The concept of Policy Based Networking has long been in use by networks for controlling traffic flows and allocating network resources to various applications. A network policy defines how traffic, user and/or applications should be treated differently within the network based on QoS parameters, and may include policy statements. In most cases, such statements are defined and managed manually by the network administrator based upon the Service Level Agreements (SLA) between the network and its customers. Management of network devices for policy conditions to be satisfied is usually performed by a set of actions performed on various devices. For example, Internet Service Providers (ISPs) rely on network operators to monitor their networks and reconfigure the routers when necessary. Such actions may work well within the ISPs own network, but when considered across the Internet, may have serious effect in balancing traffic across many ISPs on an end-to-end basis. Hence, managing traffic over multiple Autonomous System (AS) domains requires an obvious need for change in the architecture for the current Internet and the way they function.

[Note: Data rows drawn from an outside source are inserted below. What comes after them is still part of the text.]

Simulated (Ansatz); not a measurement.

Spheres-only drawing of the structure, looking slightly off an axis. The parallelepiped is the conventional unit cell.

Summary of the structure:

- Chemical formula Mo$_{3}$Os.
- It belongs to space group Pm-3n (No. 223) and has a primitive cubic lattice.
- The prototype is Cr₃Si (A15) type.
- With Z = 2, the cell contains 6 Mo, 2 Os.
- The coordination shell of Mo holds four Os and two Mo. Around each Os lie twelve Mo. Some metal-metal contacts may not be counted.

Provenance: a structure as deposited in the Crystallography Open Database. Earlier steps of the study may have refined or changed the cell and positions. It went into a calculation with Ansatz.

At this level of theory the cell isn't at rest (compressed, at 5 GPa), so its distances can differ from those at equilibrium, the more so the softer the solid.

Traffic control and policy management between these AS domains also encounter an additional set of challenges that are not present in the intra-domain case, including trust relationship between different competing ISPs. We demonstrated the architecture based on these heterogeneous policy issues and identified various architectural components which may contribute significantly towards simplification of traffic management over the Internet. Validity of the architecture and its deployment in the Internet heavily depends on the following factors:

  • 1.

    Service Level Agreements (SLAs)

  • 2.

    Autonomous Systems (ASs) relationship

  • 3.

    Traffic engineering and Internet QoS routing

  • 4.

    Internet wide resource and flow management

  • 5.

    Device configuration in support for QoS

The architecture takes into account above-mentioned factors in an integrated approach in order to support end-to-end QoS over the Internet. These factors are discussed and the design objectives of our architecture are presented throughout this chapter. We first discuss the design objectives of the architecture. In section two, we introduce background knowledge about the Internet topology and hierarchy, and identify various relationships which exist between those hierarchies. We also discuss how this knowledge of relationship between Autonomous Systems affects key design decisions. Section three provides an overview of our architecture with a brief description on various components involved within them. Section four summarizes the key features of the architecture and concludes this chapter.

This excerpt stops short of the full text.